Z80 Binary Front Panel Design

Hello fellow engineers,

I need some design design help with a Z80 based computer I am building. It will feature a binary Front Panel.

The following functions may be performed via the front panel. These are the usual things one would find on a vintage mini-computer.

• Bootstrapping
• Memory examination and loading.
• CPU status display
• CPU cycle identification LEDs
• Mode identification (Instruction Fetch, ISR, I/O, DMA, etc.)
• Processor control
• Interrupt control
• Memory protect
• Reset
• DMA assert
• Clock speed selection
• Run / Stop
• Front Panel Design Choice

A front panel can be built in several ways. A lot still needs to be decided here. There are basically two design options named A and B.

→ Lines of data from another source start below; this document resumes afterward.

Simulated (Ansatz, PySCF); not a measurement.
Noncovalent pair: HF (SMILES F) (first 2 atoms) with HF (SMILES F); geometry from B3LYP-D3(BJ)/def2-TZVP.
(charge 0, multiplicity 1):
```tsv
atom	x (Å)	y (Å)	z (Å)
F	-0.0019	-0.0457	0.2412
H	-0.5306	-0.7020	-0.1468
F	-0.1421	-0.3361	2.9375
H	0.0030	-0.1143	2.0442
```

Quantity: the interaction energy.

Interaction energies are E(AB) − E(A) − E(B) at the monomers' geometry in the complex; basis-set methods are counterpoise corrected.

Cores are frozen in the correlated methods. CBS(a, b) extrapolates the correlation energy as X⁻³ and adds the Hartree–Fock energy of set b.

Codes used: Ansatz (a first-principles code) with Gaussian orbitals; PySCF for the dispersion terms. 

• Option A: The Front Panel is tied directly to the address, data, and control buses which it monitors. Additional hardware is employed to read and write to memory and load (and track) the program counter. The original Altair 8800 actually jammed a Jump instructions onto the bus when the Run switch was depressed.

• Option B: The Front Panel is essentially an elaborate LED display and binary input peripheral that is controlled by software (a driver). This could add CPU register display.

Considerations are noted below.

1. Certainty: In Option A, the actual state of the buses will always be faithfully displayed. In Option B, the state of the buses may not always be reliably depicted because an intermediating software layer is required which is less reliable than hardware. Also, the software will need to distinguish between the reported state of the processor, and the actual real-time state of the processor when displaying the front panel status.

2. Readability: If, in Option A, the Front Panel LEDs follow the buses at all times, indeterminate displays can be expected representing the bus between valid data times. This could prove misleading. At a minimum, latches will be needed to capture the bus states at the proper time. This will take a bit of hardware. Option B poses no such problems – or rather, this is done in software.

3. Confusion: The display is to run during user applications. In Option B, the display software will need to run with the application. This complicates things. How frequently can the front panel get updated? Should it be updated after every instruction?

4. Authenticity: Option A is tied to the hardware and is representative of the actual front panels used on vintage mini and mainframe computers. Option B has a more modern and emulation feel to it.

5. Utility: Can the front panel be designed in a way, with either Option A or Option B, to support breakpoints and debugging?

Here a few thoughts on Option B.

A. Using Option B, the front panel could be updated on every instruction using instruction fetch bus signals, interrupt(s) and a few gates. But application performance will nose dive.

B. Alternatively, a front panel driver could take periodic snapshots of the processor state at a specified rate and posts the findings to the front panel.

C. If Option B is used, the Front Panel could be ignored during application execution and made available to the application for blinky lights and switch inputs which is appealing and has much merit. Option A does not provide for application use of the Front Panel.

D. Utility, as defined above, and availability to the application are most important design considerations. Certainty, as defined above, is the next important design consideration.

Option A, I fear, will significantly add to the chip count.

Does anybody have any thoughts on this? Has anyone solved this issue before me?